2e: Utility functions to deal with your lists of lists.

Lastly for this task, you will implement 4 utility functions that will help you greatly in the rest of your project.

– get_matching_rows: takes your list of lists, an integer column index, and a target value. Returns a

new list of lists that contains all rows from your data where the given column’s value matches the target

value.

– Example: get_matching_rows(data, BD.team_name, “Colorado Rockies”) should return a list of

all the rows (sublists) for which the team name is “Colorado Rockies”.

– get_column_values: takes your list of lists and an integer column index. Returns a new list that

contains the values of the target column from all of the rows.

– Example: get_column_values(data, BD.home_runs) should return a list containing all the

“home_runs” values.

– get_unique_values: takes a list of values. Returns a new list that contains all unique values in the

original list.

– Example: get_unique_values([1,1,1,2,2,3,3,10, 5, 10, 5, 10, 5]) should return a list containing

[1,2,3,10,5] (the order is not important)

– get_unique_column_values: takes your list of lists and an integer column index. Returns a new list

that contains the unique values of the target column from all of the rows. (you should use

get_column_values and get_unique_values to accomplish this).

– Example: get_unique_column_values(data, BD.year) should return a list containing each year

(but each year should only be included once)

## Task 3: Making your first graphs! (Monday, November 29th)

For this task you will implement the functionality behind the first 4 options in your menu, producing the first 4

required graphs.

For all graphs in this project

● All axes should be labeled

● Graphs should have appropriate titles

● Graphs should be saved to the computer as .pdf files with reasonable filenames

3a: Line graph of games played for one player over time

For your first graph, you will be creating a line graph of the number of games played per year for a particular

player.

To begin with, go ahead and “hardcode” in a certain player’s id (i.e., pick a player, such as “oswalro01”, and

create the graph for them). You should use your get_matching_rows() function from Task 2. Once you have a

graph that works, let the user pick between either:

a) entering the player id themselves OR

b) generating a graph for a randomly selected player

You may assume that the user will enter a correct player id.

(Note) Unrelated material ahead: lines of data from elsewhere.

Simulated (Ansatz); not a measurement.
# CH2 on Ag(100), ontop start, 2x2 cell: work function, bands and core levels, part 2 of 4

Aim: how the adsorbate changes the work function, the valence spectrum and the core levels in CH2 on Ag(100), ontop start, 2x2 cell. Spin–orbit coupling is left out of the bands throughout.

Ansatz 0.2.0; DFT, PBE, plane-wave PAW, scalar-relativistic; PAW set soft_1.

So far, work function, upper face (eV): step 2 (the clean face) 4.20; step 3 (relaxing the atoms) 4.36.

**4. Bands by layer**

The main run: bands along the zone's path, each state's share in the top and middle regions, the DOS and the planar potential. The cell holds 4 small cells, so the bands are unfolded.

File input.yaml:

3b: Line graph of games played for one player over time, separated based on team

Next, you’ll build a more complex graph based on the one that you previously produced. Graph the number of

games played per year for a specific player, but plot a separate line for each team that they played for.

Follow the same strategy as in 3a:

To begin with, go ahead and “hardcode” in a certain player’s id. Once you have a graph that works, let the user

pick between either:

c) entering the player id themselves OR

d) generating a graph for a randomly selected player

You may assume that the user will enter a correct player id.

3c: Histogram of total runs scored for all players for a specific year

Here, you will be creating a histogram with 100 bins for the number of runs scored in a specific year for all

players.

For the given year, for each player in the dataset, you will need to sum the runs from all rows

belonging to that player to calculate their total runs.

This is because some players play multiple positions or for multiple teams in one given year, as we saw from

the previous graphs!

Then, you will take a list of all of the total run values, and

give these values to matplotlib’s hist() function.

To accomplish this, you will find the get_matching_rows

and get_unique_column_values functions useful.

3d: Histogram of runs scored for all players in a specific year (with a “minimum” cutoff)

Your next task is the same as the previous task, but this time we will impose a cutoff, meaning that we will only

be graphing the data from players whose total runs value is greater than the cutoff. We’ve shown you a graph

with a cutoff set to 10, but you should design your function so that you can pass in any number as the cutoff.

For this task, you should modify the function that you wrote for the previous graph so that you can use

it for either no cutoff (equivalent to cutoff = 0), or with a cutoff! Don’t write a new function!

Task 4: Graphing the rest of your graphs! (Monday, December 6th)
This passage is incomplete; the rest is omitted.